Showing posts with label poems. Show all posts
Showing posts with label poems. Show all posts

Friday, 22 August 2025

STOLEN STORY

Sometimes I will hear a story and think that it would make a good poem. There are a number of examples of this process on the blog. Here's a poem that describes that process.

I STOLE YOUR STORY


because it was just there

attractive words hung in the air

on more than one occasion

I have taken a conversation

and cast it in ink on a page

It wrote itself from the first line. Here's a rewrite from a recent post.

A tenor weaves an old tune

breathes new life around the buildings

the wind is set on distort

as if each note had a different weight

and could only be carried so far


If I had a voice

I would sing the words

as I do at home

but in the city

I am silent

It's still not perfect but I thought the last version ended too abruptly.

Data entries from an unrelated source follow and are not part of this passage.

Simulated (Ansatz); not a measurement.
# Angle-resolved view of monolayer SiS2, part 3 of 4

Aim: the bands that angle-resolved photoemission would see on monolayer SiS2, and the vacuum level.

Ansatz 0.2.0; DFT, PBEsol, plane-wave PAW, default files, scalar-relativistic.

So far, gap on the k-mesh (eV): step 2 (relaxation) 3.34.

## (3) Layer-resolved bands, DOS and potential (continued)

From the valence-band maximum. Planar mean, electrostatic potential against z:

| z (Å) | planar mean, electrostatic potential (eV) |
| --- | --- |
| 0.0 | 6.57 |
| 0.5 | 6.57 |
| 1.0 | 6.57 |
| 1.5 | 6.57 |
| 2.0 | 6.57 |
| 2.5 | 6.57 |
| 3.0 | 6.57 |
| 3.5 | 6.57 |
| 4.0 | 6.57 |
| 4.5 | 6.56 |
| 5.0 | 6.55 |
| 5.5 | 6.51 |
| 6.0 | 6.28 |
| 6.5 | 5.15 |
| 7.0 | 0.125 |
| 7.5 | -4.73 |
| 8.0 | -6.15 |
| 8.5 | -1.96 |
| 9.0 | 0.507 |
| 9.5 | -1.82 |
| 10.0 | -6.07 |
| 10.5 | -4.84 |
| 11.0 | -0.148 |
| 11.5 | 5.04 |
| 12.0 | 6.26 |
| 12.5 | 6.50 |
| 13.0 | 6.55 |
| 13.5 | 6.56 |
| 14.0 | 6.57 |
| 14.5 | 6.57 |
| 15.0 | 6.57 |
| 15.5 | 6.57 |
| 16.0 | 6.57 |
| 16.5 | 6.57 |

Here's a very different tune by The Decemberists.

Until next time.

Friday, 1 August 2025

THE WIND IS SET ON DISTORT

Here is another poem I wrote in Estonia. It's pretty straight forward and self-explanatory.

YOU PLAY THE HAND YOU’RE GIVEN 2


I place my card

on the payment square


it buzzes

a red x flashes


unperturbed

I sit down


It’s not everyday

I fare dodge on a tram


I look about me

no one turns a hair


Seven stops later I get off


Yes I did fare dodge that trip. Then I worked out the location of the card machine. This next poem is also from the same trip.

A tenor weaves an old tune

breathes new life around the buildings

the wind is set on distort

as if each note had a different weight

and could only be carried only so far


If I had a voice

I would sing the words 

Yes I did hear a tenor sax playing in the street. Actually I jotted down the bare bones of the poem while I waited for the tram!

Brooke Sharkey has just released a video of her beautiful new single.

Until next time. 

Friday, 11 July 2025

TO PRACTICE SLEEP

A poem about an experience that felt like a dream. I had arrived in Tallinn after midnight and gone to bed in a hotel. I had awoken a couple of hours later to find the sky was light. I felt I was in a dream and wrote this brief poem.

3:30 am IN TALLINN


he wakes into a dream

there is stillness


light


no one is about

yet the fountain falls


perhaps he thinks with less pressure

than it had in the dark rain


he wonders when he will wake for real

returns to the large lonely bed to practice sleep

It is not a complex poem. I hope it captures the dreamlike state I was in on waking in the night. I have no photographs of the fountain in the daylight as it looked very small. Here's another piece of reportage.

It’s mid-summer’s evening


he’s videoing his car

phone held up on high


metal blasts out of every open door

rises skyward to fill space in the world


he’s riding the curve

of his own imagined wave

Nothing to say about this one. it was simply a note a scribbled down. I have no idea why he was making a video of his car, perhaps it seemed a good idea at the time.

I was reminded of a song the other day that I hadn't heard for a long time. This is Errollyn Wallen with the Brodsky Quartet.

Until next time.

Friday, 30 May 2025

WHO WOULD COURT MISFORTUNE?

Some poems are based on real life, some are not. This is one of those. Not sure about the ending.

ELEPHANT ORNAMENTS


My father would have none of it

china elephants holiday gifts

they always bring bad luck

and who would court misfortune?


There were moments when a child

that I sensed elephants in the living room

the drum taut tension of things unsaid

I knew not to ask

I had an interesting discussion with a friend about last post's poem and was prompted to make a number of changes.

For Euan and Murray


I am carrying you

into your dreams


This is

my walking spell


the same circuit

of forty two steps


Again and again

around this room


And as we move

all I ask of you


Is to close

those tired eyes


Then you

will cross the border


Don’t worry

the whole wide world


Will still be here

when you awaken

What do you think? Does it work better? I think so. Thanks Nel.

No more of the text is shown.